Following the shock resignation of former Chancellor Rishi Sunak, his replacement Nadhim Zahawi has said he and Prime Minister Boris Johnson want to “rebuild the economy” and get soaring inflation under control.
Mr Zahawi said “nothing is off the table” in terms of cutting taxes.
What are some of the options open to the new Chancellor to make good on those plans?
1. Cut VAT
Mr Zahawi has said he wants to do two things: cut taxes and “bear down” on inflation.
Those are not usually happy bedfellows. Cutting taxes puts more money into the economy, which drives prices up – so how can he walk this line?
A temporary cut in VAT – the tax paid when buying goods and services – from 20% to 17.5%, say, would lower the price of goods and services in the basket used to calculate inflation – taxes would get cut, and prices would go down.
But there would be some problems with this. The cut might not be passed on by struggling businesses.
Even if it were, the extra money in people’s pockets would be chasing the same number of goods in an economy where supply is the problem, risking pushing inflation, which is already rising at its fastest rate for 40 years, up even further.
In any event, prices would just go back up again when the VAT cut was reversed.
2. Bring forward income tax cuts
Mr Zahawi could bring forward the 1p income tax cut that Rishi Sunak promised would happen in 2024. before the next election.
The Taxpayers’ Alliance, a pressure group that campaigns for lower taxes, has said if the government wanted to give families “a respite from tax rises, they’d do well to simply bring forward the planned income tax cut instead of tricking taxpayers into thinking they’re better off”.
However, Rishi Sunak delayed that cut to the tax people pay on their income because it’s quite expensive – it would cost the government around £5bn.
It would also benefit higher earners much more than lower earners, and it wouldn’t slow down how quickly prices rise.
3. Cut corporation tax
Mr Zahawi has hinted that he may scrap a planned corporation tax rise due in 2023 – this is the only tax he has so far specifically mentioned. The tax on company profits is due to rise from 19% to 25% in April 2023.
In an interview with BBC Breakfast on Thursday, Mr Zahawi said: “Companies make investment decisions over the long term. One of the taxes they can compare globally is corporation tax, and I want to take a very careful look at all the measures that I can bring to bear, to bear down on inflation but also return to that dynamic economy that delivers growth.”
In March 2020 the Treasury expected the tax to raise an extra £12bn next year, rising to £17bn in 2026.
That now looks optimistic as company profits are squeezed by higher costs and lower consumer demand.
Reversing some of it would not be that expensive, and would send a pro-business, pro-growth, traditionally conservative message.
Some Conservative MPs fear that increasing the tax will discourage foreign investment in the UK, which has fallen since the country voted to leave the EU. Historically, the amount of money raised by corporation tax has increased even as the rate declined.
So if cutting taxes while lowering inflation is a tough trick to pull off, what are some of the other options Mr Zahawi has at his disposal to ease the burden?

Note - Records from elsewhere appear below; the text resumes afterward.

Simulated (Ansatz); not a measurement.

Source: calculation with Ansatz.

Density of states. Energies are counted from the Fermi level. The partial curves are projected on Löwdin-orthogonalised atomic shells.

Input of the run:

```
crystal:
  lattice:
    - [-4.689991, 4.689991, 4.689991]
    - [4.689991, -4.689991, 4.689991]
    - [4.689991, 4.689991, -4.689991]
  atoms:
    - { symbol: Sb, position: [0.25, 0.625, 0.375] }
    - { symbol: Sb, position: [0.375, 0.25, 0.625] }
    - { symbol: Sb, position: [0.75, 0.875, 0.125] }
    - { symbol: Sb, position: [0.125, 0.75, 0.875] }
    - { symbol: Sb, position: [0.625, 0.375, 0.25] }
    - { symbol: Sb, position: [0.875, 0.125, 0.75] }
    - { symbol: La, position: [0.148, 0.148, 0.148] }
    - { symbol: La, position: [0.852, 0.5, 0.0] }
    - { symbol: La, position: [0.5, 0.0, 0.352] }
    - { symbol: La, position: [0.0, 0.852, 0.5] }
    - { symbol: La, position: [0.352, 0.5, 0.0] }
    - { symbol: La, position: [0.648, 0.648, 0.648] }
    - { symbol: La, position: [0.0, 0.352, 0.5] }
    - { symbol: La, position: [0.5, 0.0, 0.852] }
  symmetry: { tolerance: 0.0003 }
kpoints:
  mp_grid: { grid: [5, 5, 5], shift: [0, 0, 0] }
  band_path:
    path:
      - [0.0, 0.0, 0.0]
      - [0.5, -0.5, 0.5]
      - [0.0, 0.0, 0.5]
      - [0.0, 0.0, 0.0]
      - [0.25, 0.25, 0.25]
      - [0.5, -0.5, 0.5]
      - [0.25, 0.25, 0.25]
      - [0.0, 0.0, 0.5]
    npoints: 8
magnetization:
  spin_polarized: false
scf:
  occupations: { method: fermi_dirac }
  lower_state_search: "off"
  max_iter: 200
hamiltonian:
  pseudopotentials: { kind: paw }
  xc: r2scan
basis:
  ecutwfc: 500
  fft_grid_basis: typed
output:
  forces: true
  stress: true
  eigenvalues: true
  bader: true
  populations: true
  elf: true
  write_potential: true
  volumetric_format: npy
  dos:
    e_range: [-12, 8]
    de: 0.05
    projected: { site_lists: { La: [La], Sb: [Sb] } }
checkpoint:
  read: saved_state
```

4. More government support
Low-income households will soon start to get government payments to help with the cost of living, and particularly their winter energy bills.
Will the new chancellor consider extending direct assistance for households?
Direct payments are unusual – certainly for a Conservative government – but these are unusual times.
Cost-of-living payments serve a dual purpose of being popular and comparatively easy to administer.
Next week, low-income households on means-tested benefits will receive the first instalment of financial support straight into their bank accounts.
Adding more payments during a tough winter ahead would allow people to spend the money quickly on the things that really matter – heating, eating and getting around.
However, direct payments are short-term by nature – unlike change to tax rises – and they still need to be paid for.
Mr Zahawi would need to find the money, at the same time as he faces pressure to cut taxes too.
These payments also risk being inflationary in themselves, adding to the likelihood of soaring prices in the longer-term.
Moreover, any government that keeps stepping in – as it has with furlough and cost of living payments – raises public expectations that it will do the same in every crisis situation.
Over time, that could become expensive and unmanageable.